The controversial process of "fracking" will be halted in England due to the risks of triggering earthquakes when trying to tap shale gas reserves, the British government announced Saturday.
"After reviewing the... report into recent seismic activity at Preston New Road, it is clear that we cannot rule out future unacceptable impacts on the local community," Business and Energy Secretary Andrea Leadsom said, referring to energy firm Cuadrilla's site in Lancashire, northwest England.
"For this reason, I have concluded that we should put a moratorium on fracking in England with immediate effect."
The recent Oil and Gas Authority (OGA) report found that it was not currently possible to accurately predict hydraulic fracturing's potential for triggering earthquakes, leading Prime Minister Boris Johnson to say he had "very considerable anxieties" about the extraction of shale gas.
The decision comes weeks before Britain goes to the polls in a general election, with the issue expected to be raised during campaigning.

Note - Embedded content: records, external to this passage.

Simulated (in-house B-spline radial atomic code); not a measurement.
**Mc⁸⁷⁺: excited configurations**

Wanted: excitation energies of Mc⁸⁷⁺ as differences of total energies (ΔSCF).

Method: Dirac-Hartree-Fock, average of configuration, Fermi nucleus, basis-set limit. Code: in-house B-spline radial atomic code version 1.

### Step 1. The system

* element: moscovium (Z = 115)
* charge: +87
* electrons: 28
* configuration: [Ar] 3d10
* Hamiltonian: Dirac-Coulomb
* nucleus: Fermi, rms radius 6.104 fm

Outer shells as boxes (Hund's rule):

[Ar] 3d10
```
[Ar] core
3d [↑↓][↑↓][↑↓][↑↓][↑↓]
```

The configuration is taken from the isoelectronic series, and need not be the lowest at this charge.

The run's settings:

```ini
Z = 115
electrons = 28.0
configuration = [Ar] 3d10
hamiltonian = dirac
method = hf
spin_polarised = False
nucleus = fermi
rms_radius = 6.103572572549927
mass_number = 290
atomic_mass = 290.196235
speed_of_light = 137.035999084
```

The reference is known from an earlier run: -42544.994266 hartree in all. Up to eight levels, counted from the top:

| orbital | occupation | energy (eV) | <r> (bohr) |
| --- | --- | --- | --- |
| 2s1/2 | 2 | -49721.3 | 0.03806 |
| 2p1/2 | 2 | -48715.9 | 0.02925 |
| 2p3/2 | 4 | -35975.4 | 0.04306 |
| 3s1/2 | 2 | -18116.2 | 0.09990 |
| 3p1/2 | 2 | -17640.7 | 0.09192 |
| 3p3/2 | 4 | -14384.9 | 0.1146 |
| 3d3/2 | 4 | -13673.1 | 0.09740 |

Opposition to shale gas extraction among the British public had risen to 40 percent from 21 percent since 2013, according to the National Audit Office.
"Public concern has centred on the risks to the environment and public health, from fracking-induced earthquakes, and the adequacy of the environmental regulations in place," it said.
Protests broke out as last year as work began on Britain's first horizontal shale gas well at Cuadrilla's Preston New Road site.
The project attracted much controversy and was opposed by local authorities, residents and environmentalists, who launched legal action to block operations.
Cuadrilla's first attempt at fracking seven years ago was ended after it triggered minor earthquakes, putting their plans on hold while more stringent measures were put in place.
But the High Court ruled last October that it did "not consider that any of the grounds of challenge raise a serious issue to be tried".
Cuadrilla announced in November that it had shale gas flowing for the first time since the ban.
Fracking uses hydraulic pressure to break up underground rock, allowing the flow of previously trapped gas.
The British Geological Survey estimates that the site Cuadrilla is exploring holds up to 2,300 trillion cubic feet (90 trillion cubic metres) of shale gas.
The amount could theoretically fill Britain's natural gas needs for more than a thousand years.
But UK gas production rates have been falling and it became a net importer of the fuel in 2004.
The government said Saturday it would "take a presumption against issuing any further Hydraulic Fracturing Consents" unless new evidence is provided.
Tom Fyans, deputy chief executive of countryside charity CPRE, called it a "fantastic win".
"Today we celebrate alongside the local communities, campaigners and environmentalists who have been campaigning valiantly to stop fracking for many years.
"This is a fantastic win for local democracy and everyone who cares about protecting the countryside from climate catastrophe and mass industrialisation."